National unity paramount to confront Putin’s war

Vladimir Putin launched an unprovoked land, air and sea attack on the sovereign nation of Ukraine.

This is Putin’s war.

America and the international community must, at long last, confront him as the world’s most dangerous man.

History informs us that this is a time for national unity, and for international resolve among all freedom-loving people. We must stand in solidarity for free people and free nations, and we must condemn the acts of Putin as those of a brutal dictator.

We Americans have seen this all before. Small men with big chips on their shoulders never care how much blood is spilled, how many people are killed, how much the world is plunged into darkness and misery. They only care that their thirst for power, for dominance, is quenched.

In this regard, we can say without hyperbole that Putin at this moment is acting precisely like Adolf Hitler did in 1938. The German fuhrer said then that his invasion of Czechoslovakia was for the benefit of the German citizens living in the Sudetenland. Within years, the world was plunged into the deadliest war in history.

Likewise, Putin annexed Crimea and portions of Ukraine not quite a decade ago, and before Thursday, he used “defense of Russian speakers” in Ukraine as his pretext for a broad invasion.
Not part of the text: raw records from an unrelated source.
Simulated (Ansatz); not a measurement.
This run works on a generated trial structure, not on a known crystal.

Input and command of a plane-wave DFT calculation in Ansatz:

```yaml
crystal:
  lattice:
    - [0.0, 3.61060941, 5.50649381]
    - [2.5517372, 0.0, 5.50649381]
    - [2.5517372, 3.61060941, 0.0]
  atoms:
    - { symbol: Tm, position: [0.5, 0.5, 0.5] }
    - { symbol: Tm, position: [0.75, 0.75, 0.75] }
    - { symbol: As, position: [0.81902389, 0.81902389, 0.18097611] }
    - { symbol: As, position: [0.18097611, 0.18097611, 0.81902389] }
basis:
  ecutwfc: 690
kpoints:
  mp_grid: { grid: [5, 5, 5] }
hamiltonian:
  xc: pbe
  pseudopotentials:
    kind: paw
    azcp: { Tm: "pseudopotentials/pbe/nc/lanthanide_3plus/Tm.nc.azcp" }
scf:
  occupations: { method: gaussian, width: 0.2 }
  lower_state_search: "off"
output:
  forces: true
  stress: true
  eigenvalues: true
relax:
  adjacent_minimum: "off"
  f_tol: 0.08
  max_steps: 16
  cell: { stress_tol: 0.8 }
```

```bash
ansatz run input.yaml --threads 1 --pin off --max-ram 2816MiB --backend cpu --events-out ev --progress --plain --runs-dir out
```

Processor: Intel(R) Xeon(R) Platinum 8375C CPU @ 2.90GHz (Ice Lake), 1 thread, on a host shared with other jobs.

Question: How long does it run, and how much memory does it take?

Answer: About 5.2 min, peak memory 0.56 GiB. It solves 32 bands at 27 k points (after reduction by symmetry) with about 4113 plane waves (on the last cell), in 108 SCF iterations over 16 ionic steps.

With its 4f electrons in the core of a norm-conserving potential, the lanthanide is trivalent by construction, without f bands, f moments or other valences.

Putin is determined to remake the mistakes of the past. The international community has, until now, shrugged off his despotic designs on reassembling his beloved USSR.

The Russian president was a middling apparatchik — a KGB agent in what President Ronald Reagan labeled an evil empire — in the final days of the USSR. Some 40 years later, Putin is an unstable agent of international chaos, bitter but emboldened, nostalgic for a new Cold War or a new hot war.

Putin is a kleptocratic who to date has gotten away with looting his nation, converting its treasury to his own, empowering himself and a small circle of oligarchs to become some of the world’s richest men. His thuggish regime tolerates no dissent or criticism. It jails, poisons or kills dissidents, political rivals, critics and perceived enemies. None of this is news, or new to Russia, frankly. All that’s new is that Putin, this time, finally followed through on his bluster.

President Joe Biden had warned about an imminent invasion for weeks as Russian troops and military hardware massed around Ukraine’s borders. Biden was so open about intelligence around the threat that he was criticized for being overly dramatic.

But Indiana Republican Sen. Todd Young was among thoughtful leaders wise enough to acknowledge the threat. Young recognized the national and international interests at stake. He praised Biden’s leadership and backed sanctions against Russia. Young also made clear the need for Americans to stand united.

“All of us need to be clear that Vladimir Putin is a threat to the democratic, rules-based order that has benefitted countless Americans,” Young said.

Young realizes that if ever there was a time that Americans need to speak with one voice, it is now. Ukraine is a sovereign nation. And Russia is better than Vladimir Putin.

This is a time to stand up to Putin, a singular bully whose time on the world stage must end. The fate of freedom-loving people depends on it.